To see this, observe that if a student’s test score is $\mathrm{H}$ the probability they go to college $(D=1)$ is $3 / 4$ for both Jennifers and Georges. Similarly, if their test score is $\mathrm{L}$ the probability they go to college is $1 / 4$ for both types. This means that college attendence is independent of type, conditional on the aptitude test score.

The conditional ACE depends on the test score. Among students who receive a high test score, $3 / 4$ are Jennifers and $1 / 4$ are Georges. Thus the conditional ACE for students with a score of $\mathrm{H}$ is $(3 / 4) \times 10+$ $(1 / 4) \times 4=\$ 8.50$. Among students who receive a low test score, $1 / 4$ are Jennifers and $3 / 4$ are Georges. Thus the ACE for students with a score of $\mathrm{L}$ is $(1 / 4) \times 10+(3 / 4) \times 4=\$ 5.50$. The unconditional ACE is the average, $\mathrm{ACE}=(8.50+5.50) / 2=\$ 7$, because $50 %$ of students each receive scores of $\mathrm{H}$ and $\mathrm{L}$.

Theorem $2.12$ shows that the conditional ACE is revealed by a regression which includes test scores. To see this in the wage distribution, suppose that the econometrician collects data on the aptitude test score as well as education and wages. Given a random sample of 32 individuals we would expect to find the wage distribution in Table $2.4$.

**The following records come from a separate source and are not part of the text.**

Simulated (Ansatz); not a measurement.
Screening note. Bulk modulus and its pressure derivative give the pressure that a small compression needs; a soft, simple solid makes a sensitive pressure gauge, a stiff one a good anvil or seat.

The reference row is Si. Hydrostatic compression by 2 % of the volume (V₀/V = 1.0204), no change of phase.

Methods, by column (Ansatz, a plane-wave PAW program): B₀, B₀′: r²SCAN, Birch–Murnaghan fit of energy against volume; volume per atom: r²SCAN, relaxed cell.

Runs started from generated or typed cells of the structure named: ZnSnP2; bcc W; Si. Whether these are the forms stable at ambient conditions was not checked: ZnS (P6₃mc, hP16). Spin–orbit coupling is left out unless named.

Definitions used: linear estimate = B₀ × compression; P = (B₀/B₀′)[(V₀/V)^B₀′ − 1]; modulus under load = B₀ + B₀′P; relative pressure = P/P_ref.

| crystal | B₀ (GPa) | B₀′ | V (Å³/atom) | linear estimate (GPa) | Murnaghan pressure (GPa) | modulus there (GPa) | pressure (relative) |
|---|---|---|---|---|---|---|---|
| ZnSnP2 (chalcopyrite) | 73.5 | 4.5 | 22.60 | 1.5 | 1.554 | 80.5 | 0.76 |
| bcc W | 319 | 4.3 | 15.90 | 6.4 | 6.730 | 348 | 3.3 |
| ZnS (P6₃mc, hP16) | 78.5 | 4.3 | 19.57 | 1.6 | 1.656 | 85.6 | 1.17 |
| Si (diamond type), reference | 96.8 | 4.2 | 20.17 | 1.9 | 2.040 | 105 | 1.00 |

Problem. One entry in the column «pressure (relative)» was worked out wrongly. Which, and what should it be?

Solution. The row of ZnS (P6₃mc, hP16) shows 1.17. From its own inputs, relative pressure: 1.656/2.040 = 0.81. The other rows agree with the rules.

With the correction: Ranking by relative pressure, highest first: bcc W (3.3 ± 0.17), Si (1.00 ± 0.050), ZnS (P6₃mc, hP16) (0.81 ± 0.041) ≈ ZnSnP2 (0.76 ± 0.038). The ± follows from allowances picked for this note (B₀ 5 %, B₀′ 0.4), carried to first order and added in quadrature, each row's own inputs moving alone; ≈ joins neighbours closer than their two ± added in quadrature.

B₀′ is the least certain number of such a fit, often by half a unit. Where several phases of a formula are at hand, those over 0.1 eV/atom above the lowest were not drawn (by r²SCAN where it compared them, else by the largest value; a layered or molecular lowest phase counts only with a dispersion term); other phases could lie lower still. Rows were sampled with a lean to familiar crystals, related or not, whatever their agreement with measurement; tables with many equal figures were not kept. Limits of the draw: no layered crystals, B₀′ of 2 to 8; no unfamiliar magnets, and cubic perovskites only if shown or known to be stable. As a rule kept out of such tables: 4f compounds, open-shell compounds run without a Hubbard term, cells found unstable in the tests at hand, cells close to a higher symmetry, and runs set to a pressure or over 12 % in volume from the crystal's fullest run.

Define a dummy highscore to indicate students who received a high test score. The regression of wages on college attendance and test scores with their interaction is

\[ \mathbb{E}[\text { wage } \mid \text { college, highscore }]=1.00 \text { highscore }+5.50 \text { college }+3.00 \text { highscore } \times \text { college }+8.50 \text {. } \]

The coefficient on college, $\$ 5.50$, is the regression derivative of college attendance for those with low test scores, and the sum of this coefficient with the interaction coefficient $\$ 3.00$ equals $\$ 8.50$ which is the Table 2.4: Example Distribution 2

	$\$ 8$	$\$ 10$	$\$ 12$	$\$ 20$	Mean
High-School Graduate + High Test Score	1	3	0	0	$\$ 9.50$
College Graduate + High Test Score	0	0	3	9	$\$ 18.00$
High-School Graduate + Low Test Score	9	3	0	0	$\$ 8.50$
College Graduate + Low Test Score	0	0	3	1	$\$ 14.00$

regression derivative for college attendance for those with high test scores. $\$ 5.50$ and $\$ 8.50$ equal the conditional causal effects as calculated above.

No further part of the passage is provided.